On the trail: Leaders relate unusual sightings while campaigning
Published 12:00 am Sunday, February 22, 2009
Alderman Mark Fortenbery was admittedly gun shy while on the campaign trail — and with good reason.
When Fortenbery was campaigning for the position of Ward 5 alderman for the City of Natchez, he got a surprise he never could have anticipated.
As he was going from door to door near Adams County Christian School one homeowner pulled a gun on him.
“It was one of the biggest pistols I’ve ever seen in my life, because it was right there in my nose,” Fortenbery said. “He opened the door and he had it fully drawn right up to my face.”
Fortenbery put his hands up in surrender and told the resident he was only campaigning.

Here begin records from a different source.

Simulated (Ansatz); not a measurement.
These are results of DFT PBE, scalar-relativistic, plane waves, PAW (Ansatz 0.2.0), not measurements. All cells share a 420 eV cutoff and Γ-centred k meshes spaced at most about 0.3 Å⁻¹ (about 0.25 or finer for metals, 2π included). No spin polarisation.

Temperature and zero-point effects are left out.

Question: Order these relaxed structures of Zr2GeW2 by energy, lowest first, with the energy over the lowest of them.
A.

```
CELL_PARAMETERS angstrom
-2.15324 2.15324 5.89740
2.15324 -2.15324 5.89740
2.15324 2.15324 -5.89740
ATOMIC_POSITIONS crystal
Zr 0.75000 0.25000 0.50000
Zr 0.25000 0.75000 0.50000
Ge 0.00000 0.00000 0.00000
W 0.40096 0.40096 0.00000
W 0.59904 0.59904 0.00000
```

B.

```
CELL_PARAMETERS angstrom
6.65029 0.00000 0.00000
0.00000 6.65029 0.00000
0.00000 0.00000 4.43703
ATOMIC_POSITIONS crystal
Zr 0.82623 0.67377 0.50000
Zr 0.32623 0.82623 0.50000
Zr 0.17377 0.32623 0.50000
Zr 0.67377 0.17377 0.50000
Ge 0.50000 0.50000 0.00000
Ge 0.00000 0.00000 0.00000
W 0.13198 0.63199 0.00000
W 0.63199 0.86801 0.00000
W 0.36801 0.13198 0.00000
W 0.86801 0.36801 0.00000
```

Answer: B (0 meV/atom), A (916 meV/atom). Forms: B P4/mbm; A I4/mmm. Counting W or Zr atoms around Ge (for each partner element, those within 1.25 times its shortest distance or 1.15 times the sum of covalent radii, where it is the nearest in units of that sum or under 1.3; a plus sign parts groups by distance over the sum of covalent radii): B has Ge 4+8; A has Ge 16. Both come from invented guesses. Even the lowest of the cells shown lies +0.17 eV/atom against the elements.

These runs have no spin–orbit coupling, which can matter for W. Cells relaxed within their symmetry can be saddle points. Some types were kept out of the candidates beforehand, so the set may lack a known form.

“(The resident) said, ‘You can’t trust anyone these days,’” Fortenbery said.
Fortenbery simply gave the man a push card to prove he was campaigning and then the man put the gun aside.
For the next couple of seconds Fortenbery kept talking to the man, who continued to clutch the gun.
“It wasn’t like he had just made a mistake. He never did say ‘sorry,’” Fortenbery said. “He did say he’d vote for me.”
Not only was Fortenbery new to campaigning, it was only his third day pounding the pavement.
“I’ve never had a gun pulled on me all my life,” he said. “It scared me to death.”
The biggest thing Fortenbery worried about as he started the campaign trail was getting bit by a dog, he said.
After the gun incident, he said he wasn’t going to quit campaigning, but he treaded a little more lightly.
“You could say I was a little bit gun shy,” he said.
Bob Pollard
Bob Pollard was campaigning for Ward 4 alderman when he and his daughter discovered someone who wouldn’t be voting for him.
Pollard said he had enlisted family help on the campaign trail and they were going door-to-door.
His 20-year-old daughter had knocked on a door, taken a step back and seen a man’s foot in the flowerbed.
“She ran to the front yard and collapsed and started squalling,” Pollard said.
The Pollards called 911 and later learned the elderly man died of natural causes.
“That’s the most odd thing to happen to anybody,” Pollard said.
“One thing’s for sure, you never know what’s behind that door,” he said. “I never dreamed of anything like that happening.”
Donnie Holloway
Natchez City Clerk Donnie Holloway has been around the block a few times when it comes to campaigning, but in 2007 when he ran for circuit clerk, he got a bit of a surprise.
“I was knocking on people’s doors, and I came to this house — I didn’t even knock on the door — and the dog came charging out at me,”
Holloway said.
The owner of the house reprimanded the dog, which kept it from attacking Holloway, but as soon as he stopped paying attention the dog took advantage.
“I turned around after I gave her my push card, and the dog was latched onto my leg,” he said.
The dog, which clamped on to the back of Holloway’s upper leg, was a mixed breed with what looked like some pit bull in it, Holloway said.
“I moved on quickly,” he said.
He said on the campaign trail, you never know what you’re going to find behind closed doors.
Holloway said he also knocked on the door of a different house, and he was invited in only to find a couple in bed together.
“They thought I was a relative,” Holloway said.